17 Feb 04 - 07:06 PM (#1118063)
Subject: Lyr Req: Pretty Caroline
From: GUEST, Diane, a guest

Hi all,
Ralph Vaughan Williams' English Folk song Suite supposedly features a song called "Pretty Caroline" in the first movement. I've been unable to find any information about this song. Does anyone out there have lyrics or a melody, or any information at all on this folk song? Thanks
Diane


17 Feb 04 - 07:59 PM (#1118089)
Subject: RE: Lyr Req: Pretty Caroline
From: masato sakurai

From folktrax:
PRETTY CAROLINE - "One morning in the month of May when brightly shone the day" - "A lock of hair and a ring of gold, Young William he did show" - ROUD#1448 - SHARP Novello School Series 7 - SHARP-KARPELES CSC 1974 #145 pp557-8 Mrs Bray, Langport, Som 1904. Shadrach Clifford, Armscote, Warwicksh 1912/ Wm Pittaway, Burford, Oxford 1923 - WILLIAMS FSUT #677 (w/o)

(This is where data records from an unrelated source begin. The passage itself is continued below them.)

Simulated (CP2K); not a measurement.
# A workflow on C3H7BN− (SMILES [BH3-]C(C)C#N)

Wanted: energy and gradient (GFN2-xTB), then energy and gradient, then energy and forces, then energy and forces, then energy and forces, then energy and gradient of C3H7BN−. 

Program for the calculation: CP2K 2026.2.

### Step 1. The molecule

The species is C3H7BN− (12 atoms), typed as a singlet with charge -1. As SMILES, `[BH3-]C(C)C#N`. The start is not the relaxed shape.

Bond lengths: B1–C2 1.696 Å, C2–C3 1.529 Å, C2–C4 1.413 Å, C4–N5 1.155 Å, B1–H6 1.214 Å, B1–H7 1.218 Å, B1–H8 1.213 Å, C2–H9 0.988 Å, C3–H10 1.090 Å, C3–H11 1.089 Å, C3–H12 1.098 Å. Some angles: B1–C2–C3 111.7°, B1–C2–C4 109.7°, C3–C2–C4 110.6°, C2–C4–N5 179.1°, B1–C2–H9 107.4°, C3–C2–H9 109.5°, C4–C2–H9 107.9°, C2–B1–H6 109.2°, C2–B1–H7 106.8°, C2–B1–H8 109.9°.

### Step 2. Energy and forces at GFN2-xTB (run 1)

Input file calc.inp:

17 Feb 04 - 08:05 PM (#1118091)
Subject: RE: Lyr Req: Pretty Caroline
From: Allan C.

I've found no useful resources thus far. I'll keep looking. This may take quite some time. Please be sure to check back from time to time.


17 Feb 04 - 08:05 PM (#1118094)
Subject: RE: Lyr Req: Pretty Caroline
From: Q (Frank Staplin)

I think you are referring to "Seventeen (Sixteen) Come Sunday," which is featured in the first movement of the Suite. The old song has many other names and versions; one could be Pretty someone or other.
See threads 19258 for lyrics and 30725 for discussion by Malcolm Douglas.
Seventeen
Seventeen


17 Feb 04 - 08:17 PM (#1118097)
Subject: RE: Lyr Req: Pretty Caroline
From: masato sakurai

See also Malcolm Douglas's post at folktrax.


17 Feb 04 - 08:52 PM (#1118106)
Subject: RE: Lyr Req: Pretty Caroline
From: Malcolm Douglas

Vaughan Williams got a song called Pretty Caroline from Mrs Powell of Herefordshire (August 1908: information from the book mentioned in the previous link), and I should not be surprised if that were the one; though he also used songs found by other collectors, so the Sharp one mentioned is also a possibility; a tune comparison ought to settle it. I don't think that Mrs Powell's set has ever been published in its original form. Probably you can find more details in one of the standard works on the composer. Meanwhile, I wouldn't want to guess which of several unrelated songs which are sometimes called by that name might be in question here.

This is the second tune in the first movement, and therefore not Seventeen Come Sunday, which is the first (the third is Dives and Lazarus).


17 Feb 04 - 09:32 PM (#1118118)
Subject: RE: Lyr Req: Pretty Caroline
From: Q (Frank Staplin)

The titles I have for Williams orchestral "Folk Song Suite" are:
1. March- Seventeen Come Sunday
2. Intermezzo- My Bonny Boy
3. March- Folk Songs from Somerset

I don't have the score, so wasn't aware that more than one song was included in the 1st movement.


17 Feb 04 - 09:37 PM (#1118119)
Subject: RE: Lyr Req: Pretty Caroline
From: Malcolm Douglas

Programme notes off the web; I haven't seen the score. In many of RVW's pieces only the first tune of a group is actually named. First time I ever heard his "Greensleeves", I noticed that it included Lovely Joan. Mentioned that to the bloke who had played it; he had had no idea, and had assumed that it was a variation on the Greensleeves tune. Percy Grainger was more forthcoming about his sources.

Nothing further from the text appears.